It would require all of Walsh’s skills to keep his squad from letting Joe’s loss send them sliding backwards down the slope they had just begun to ascend. Afterwards, the same prognosticators who were lining up in September to announce the Niners’ impending doom would, come the end of December, pronounce this “the best coaching job in Walsh’s career with the Forty Niners.” He showed no external signs of panic at the situation. “We really leaned on the foundation we’d built,” he later pointed out, “on intensity, on communication, focus and the rest. We’d built a really solid foundation for when things would go wrong and we managed to keep things going. As vital as Joe was, the team just continued to play.”

And Bill immediately adjusted his system to fit his new quarterback. Kemp was under six foot tall, mobile and possessed a strong arm, but his height made seeing downfield and getting enough clearance to make his passes in the face of a pass rush problematic. To compensate, “our linemen were asked to engage their pass rushers earlier and stay in front of them,” Bill explained. In so doing, “they sacrificed their ability to sustain their blocks, but if they stopped the rushers early, Jeff could get some clearance and his height disadvantage wouldn’t be a factor. We also emphasized the play pass because faking the run would take some of the heat off. But, again, anytime you play-fake and offensive linemen drive out much as they do when they’re run blocking, they can lose their men quickly. In Jeff’s case, he’d get the time he needed to get the ball off, but he’d be hit right after he threw, almost without exception.” Bill also put more emphasis on deep pass patterns to make maximum use of Kemp’s arm. The results were impressive. Jeff Kemp, who had averaged under fifty percent completions heretofore in his career, began completing almost sixty percent of his throws and, within three weeks, was leading the league in passing.

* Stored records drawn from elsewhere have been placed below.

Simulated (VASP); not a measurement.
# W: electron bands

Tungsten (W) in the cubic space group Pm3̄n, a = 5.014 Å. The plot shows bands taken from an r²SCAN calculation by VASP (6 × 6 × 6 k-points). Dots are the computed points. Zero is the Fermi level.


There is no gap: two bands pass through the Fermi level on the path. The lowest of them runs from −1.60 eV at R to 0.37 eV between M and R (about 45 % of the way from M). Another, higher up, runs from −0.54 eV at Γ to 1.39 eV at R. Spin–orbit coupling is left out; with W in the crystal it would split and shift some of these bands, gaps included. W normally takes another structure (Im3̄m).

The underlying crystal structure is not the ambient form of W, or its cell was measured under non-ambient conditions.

After losing to the Rams, the Niners formed up behind Kemp and handled the Saints at home, 26-17. The following Sunday they faced the Dolphins down in Miami and, despite Miami’s ranking as the second best offense in the NFL plus 90 degree temperatures accompanied by sixty percent humidity, the Niners defense was dominant. “Marino was made to look more like Steve DeBerg than the quarterback who a week ago became the NFL’s top rated passer of all time,” the Chronicle reported. “He finally left the game to a chorus of boos midway through the fourth quarter, after Lott’s second interception [which] he lateraled to Tom Holmoe [who] went 66 yards for a touchdown.” The final score was 31-16.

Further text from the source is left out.